Latest on economy updates: leading indicators points to economic growth for this year and the government eyes P2.268-trillion budget for next year.
This is indeed good news for the improving economic climate of the Philippines.
The National Statistical Coordination Board reported that the Philippines’ economic growth appears to be locked in for the first quarter as an index tracking 11 key indicators improved for the first time after a decline in 2012albeit remaining in negative territory.
The leading economic indicator improved to -0.008 from -0.013 in the 4th quarter of 2012.
Because of this, the it is a sign that the economy will be in good performance in the next few months as what Cid L. Terosa, senior economist at the University of Asia and the Pacific, said that “Barring any negative events, the rise in the LEI is a harbinger of positive expectations for future business and economic growth.”
Emmanuel A. Leyco, analyst at the Asian Institute of Management, backed Terosa saying that “The slowdown in the decline of the LEI is good as it indicates that there is still optimism in economic growth driven by consumption from remittances.”
The GDP of 2012 grew at 6.6%, exceeding the government’s target of 5-6% and for this year, the government is targeting 6-7% growth.
The 5 indicators, which contributed positive to LEI, went up by 52.9% from 15.4% in the previous quarter. Visitor arrivals topped the list with the new number of business, foreign exchange rate, the stock price index and the consumer price index following.
The wholesale price index, total merchandise imports, electric energy consumption, hotel occupancy rate and money supply also reported declines, combining an overall 47.1%.
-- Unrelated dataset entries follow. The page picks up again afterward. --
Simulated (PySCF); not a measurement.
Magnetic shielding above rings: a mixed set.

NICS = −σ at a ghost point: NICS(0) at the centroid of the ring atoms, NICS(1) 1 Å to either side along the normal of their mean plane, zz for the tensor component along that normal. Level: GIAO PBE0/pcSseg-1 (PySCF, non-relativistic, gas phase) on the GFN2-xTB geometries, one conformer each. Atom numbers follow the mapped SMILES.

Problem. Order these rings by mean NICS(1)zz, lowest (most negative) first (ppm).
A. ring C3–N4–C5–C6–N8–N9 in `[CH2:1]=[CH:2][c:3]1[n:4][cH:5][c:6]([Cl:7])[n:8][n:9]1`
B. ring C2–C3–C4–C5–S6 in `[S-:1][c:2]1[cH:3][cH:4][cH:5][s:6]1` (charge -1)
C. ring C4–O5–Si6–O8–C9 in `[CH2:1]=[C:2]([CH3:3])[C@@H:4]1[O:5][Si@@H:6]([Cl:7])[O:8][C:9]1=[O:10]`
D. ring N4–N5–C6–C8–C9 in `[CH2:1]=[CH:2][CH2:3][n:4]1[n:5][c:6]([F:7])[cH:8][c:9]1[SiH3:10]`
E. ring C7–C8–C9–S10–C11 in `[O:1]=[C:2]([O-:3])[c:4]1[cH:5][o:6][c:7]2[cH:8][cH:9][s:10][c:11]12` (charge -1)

“For the Q1 2013 LEI, three indicators shifted direction in contribution from the fourth quarter of 2012, namely: terms of trade index from positive to negative, and number of new businesses and visitor arrivals from negative to positive,” the NSCB said.
“We expect growth to ease to 5.8% in 2013 from 6.6% in 2012, given domestic consumption remains resilient, as growth from within and steady remittance inflows insulate the domestic economy from external shocks. Imports growth could rebound after a subdued 2012, while the contribution of net exports to growth fade, there are a few positive upsides to growth as we watch out for the PPP program by the Philippine government to provide upside momentum to growth in 2013,” Mr. Jeff Ng, an Economist at Standard Chartered Bank in Hong Kong, said.
In order to maintain the impressive economic growth and to support the targeted 6.5-7.5% growth for next year, the Philippine government is eyeing a P2.268 trillion for 2014, 13% higher than this year’s P2.006 trillion
The proposed 2014 ceiling is P262.1 billion more than this year’s budget, which assumed gross domestic product (GDP) growth of 6-7%.
With the agriculture sector expecting a 3.5-4.5 growth this year, this could grow 3.3.-4.3% in 2014 with the budget. The growth for 2013 and 2014 is higher than the 2.92% growth in 2012.
The medium-term growth will be fueled by the government’s food sufficiency program. The livestock and poultry expansions will be supported by the infrastructure support system, promotion of feed substitutes, and expansion of export opportunities.
In other sectors, industry is expected to grow 7.4-8.6% in 2014, up from 6.6-7.6% outlook this year while the services sector is expected to expand by 6.5-7.4% in 2014, up from the 6.3-7.3% outlook for this year. It is expected to be driven mainly by transportation, tourism and the real estate sectors.
Other assumptions detailed in the memorandum are gross national income growth of 5.8-6.8%, up from the 5.5-6.5% expected this year and last year’s actual rate of 5.8%; inflation staying within 3-5%; a 364-day Treasury bill rate of 2-4%; and a peso-dollar exchange rate of P42-45 per US dollar — all unchanged from this year.
The budget memorandum notes that risks to inflation remain “broadly balanced” despite lingering concerns over the weak global economic environment.
Interest rates and the peso, meanwhile, will be supported by the domestic economy’s resilience and will be influenced by developments in the government’s fiscal position and the central bank’s policy stance, as well as the expectation of a steady stream of capital inflows and remittances.
On the fiscal side, the budget deficit is expected to settle at 2% of GDP this year and next year, in line with the government’s medium-term fiscal consolidation program.
For government spending, it will rise to P2.291 trillion or 17.2% of GDP in 2014 higher from this year’s P1.984-trillion program or 16.7% of the economy.
The budget memorandum stated that “This is a considerable expansion of 15.5% or P307.5 billion from the 2013 outlook, to enable increased investments in infrastructure, in good governance and anti-corruption, in building human capabilities especially of the poor, through quality education, public health care and housing and in climate change adaptation measures fundamental requirements for the country’s competitiveness and development.”
To value the education of the Filipino youths, the Department of Education was given a tentative budget at P1.049 trillion, making DepEd the highest ceiling in the budget for government agencies.
The Department of Public Works and Highways (DPWH) follows at P189.295 billion. Then the next are Department of Interior and Local Government (DILG) at P92.215 billion and the Department of National Defense (DND) at P81.78 billion.
Department of Social Welfare and Development, Department of Health, and Department of Agriculture were given P66.878 billion,P51.756 billion, and P48.33 billion respectively.